Hundreds of suburban voting precincts cut
BY LISA DONOVAN Cook County Reporter ldonovan@suntimes.com November 1, 2011 10:44AM
Cook County Clerk David Orr and Broadview Village Trustee Mr Woodie Morris hold a silver Dollar that had been tossed in the air to decide the Broadview Village Trustee race. Each candidate recieved 458 votes resulting in a tie. Monday, May 2, 2011 | Brian Jackson~Sun-Times
Updated: December 3, 2011 8:13AM
Cook County commissioners signed off on Clerk David Orr’s plan to slash 264 voter precincts in the suburbs, a move that not only saves $1 million but reflects a sign of the times, Orr’s staff says.
In the 2008 election roughly 25 percent of the 1 million voters opted to cast their ballots either through early voting or absentee ballot, slashing the need for all 1,937 precincts — and the staff that works the polling place — that are in use today, Orr’s chief of staff Clem Balanoff said during a committee hearing of the Cook County Board on Tuesday.

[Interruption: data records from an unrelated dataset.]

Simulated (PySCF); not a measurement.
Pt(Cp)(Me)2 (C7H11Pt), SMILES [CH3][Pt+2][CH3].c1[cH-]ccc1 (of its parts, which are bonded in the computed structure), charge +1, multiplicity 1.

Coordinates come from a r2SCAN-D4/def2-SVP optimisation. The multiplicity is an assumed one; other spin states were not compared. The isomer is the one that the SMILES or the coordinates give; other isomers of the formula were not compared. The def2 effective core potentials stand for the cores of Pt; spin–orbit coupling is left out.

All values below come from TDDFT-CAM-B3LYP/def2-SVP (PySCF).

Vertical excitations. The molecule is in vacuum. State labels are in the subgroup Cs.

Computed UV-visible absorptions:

The number of early voters may continue to grow with the change in the law that opens the door for any voter to cast a ballot early.
“You used to need a reason, [such as] you were going to be out of town,” Balanoff said, explaining that requirement has gone away.
Some of the remaining 1,673 precincts may see as many as 1,100 to 1,200 voters, prompting Cook County Commissioners William Beavers and Joan Murphy to question whether state law allows that.
The state standard is 800 voters per precinct. But in an e-mailed statement, Orr spokeswoman Courtney Greve said the County Board has the home rule authority to alter precinct boundaries as it sees fit; the last time the board did it was in 2009.
In addition, the election code predates early voting and no-fault absentee voting, she said. The clerk’s office did an analysis of election day turnout at the largest precincts and decided against consolidating polling places where expected turnout would be too high.
The County Board ultimately approved the measure Tuesday.
Greve said legal notices will go in to the newspapers about precinct changes, and mass mailings will be sent to voters notifying them of their new polling place before the March primary.